Sql-server – Create index on 106 million row table

indexsql server

I have an application that is installed world wide that uses SQL versions from SQL Server 2008 Express to SQL Server 2017 Enterprise edition.

I have tried several ways to create an index (3 columns with an include of 3 columns) on a big table where the Database is usually in simple recovery model but can be as Full recovery model… Hardware can vary drastically from one customer top another:

  1. Alter table create index…
  2. Create a tmp table with the new
    index and copy the data with an "insert into" followed with a drop
    table of the original table and a rename of the tmp table to replace
    the original one.
  3. Create a tmp table with the new index and use a
    PowerShell script to copy the data followed by a drop table of the
    original table and a rename of the tmp table to replace the original
    one.

The quickest of the 3 was the 1st option (the traditional way of creating a non-clustered index) which took 1h15m for a bit over 106 million records (the table has 200 columns… not ideal but it's what I'm working with) the other options took triple the time and more)
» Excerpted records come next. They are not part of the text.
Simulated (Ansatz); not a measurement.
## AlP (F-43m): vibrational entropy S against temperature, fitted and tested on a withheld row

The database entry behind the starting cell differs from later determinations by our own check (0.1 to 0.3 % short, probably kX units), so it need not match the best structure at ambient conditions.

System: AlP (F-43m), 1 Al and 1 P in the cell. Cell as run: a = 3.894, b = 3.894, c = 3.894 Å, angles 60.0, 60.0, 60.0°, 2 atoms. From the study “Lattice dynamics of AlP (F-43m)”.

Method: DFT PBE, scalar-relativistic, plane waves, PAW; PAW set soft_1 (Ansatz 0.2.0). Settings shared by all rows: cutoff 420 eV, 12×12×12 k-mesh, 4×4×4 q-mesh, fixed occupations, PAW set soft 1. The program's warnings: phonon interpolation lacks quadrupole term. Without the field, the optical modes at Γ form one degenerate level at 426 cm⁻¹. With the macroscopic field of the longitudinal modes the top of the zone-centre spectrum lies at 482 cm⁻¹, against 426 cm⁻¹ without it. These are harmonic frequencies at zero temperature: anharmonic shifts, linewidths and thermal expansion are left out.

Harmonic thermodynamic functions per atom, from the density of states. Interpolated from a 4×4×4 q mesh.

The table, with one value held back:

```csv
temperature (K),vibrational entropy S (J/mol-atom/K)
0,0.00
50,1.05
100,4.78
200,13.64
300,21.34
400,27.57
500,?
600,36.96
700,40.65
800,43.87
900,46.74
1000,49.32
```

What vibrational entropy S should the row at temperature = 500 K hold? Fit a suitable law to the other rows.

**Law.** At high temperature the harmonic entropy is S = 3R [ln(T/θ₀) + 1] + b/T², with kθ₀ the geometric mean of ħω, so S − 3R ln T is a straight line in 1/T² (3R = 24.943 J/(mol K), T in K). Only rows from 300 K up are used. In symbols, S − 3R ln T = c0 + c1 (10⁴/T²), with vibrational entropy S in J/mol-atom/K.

Unfortunately, I can't use the online feature since there are a variety of SQL Server versions and the online is only good for enterprise edition.

An hour and 15 minutes in my lab is too long and I would like to try to find another way to bring that down, specially that in one of our next application updates, we will need to create 23 indexes… and I haven't seen an update that takes 5-6 hours nor will customers want to wait 5-6 hours for an update of a software.

Also, the update will require no activity on the database during the update.

All I'm looking for are ideas I can try to get my indexes created in a reasonable amount of time. No code! just need theoretical ideas.

Any idea would be greatly appreciated.

Best Answer

I'm leaving this as an answer, even though it's mostly an Extended Comment®.

You don't mention the index definitions, or the types of columns you're trying to index. You say the table is 200 columns, but unless you're creating a clustered index, that shouldn't matter. Unless you're trying to create a nonclustered index on 200 columns. If so, please reconsider.

Given that you're doing this across many different versions, it's likely that they're all on different hardware as well. In the case of creating indexes, hardware and existing indexes will have a dramatic impact on how long it takes to complete. It's not like you can tune the query behind index creation. Likewise, the ability for Enterprise Edition to parallelize index creation can be an important factor.

Aside from hardware, system concurrency can play a part as well, either via blocking or overall resource usage. You don't mention if these are issues, so again it's a blind spot for anyone trying to answer.

In newer versions of SQL Server, you can choose to sort index creation in tempdb. This can help, as long as tempdb isn't Full Metal Potato© across your different environments.

Finally, you don't mention the recovery model of your databases. Since CREATE INDEX can be minimally logged, it may be worth switching to SIMPLE or BULK LOGGED recovery model if possible. This will depend on your RPO and RTO goals, and if they can be dismissed for a window to create the indexes.

A quick comment on step 2 that relates a bit to the comment above: If you create a table with no indexes, then do your data load and create indexes, it will likely be faster. Especially in SIMPLE or BULK LOGGED, you can use the TABLOCK hint to potentially get minimal logging on the insert as well as the index creation.

Your question will probably be closed as too broad, but I hope you find this Extended Comment® helpful.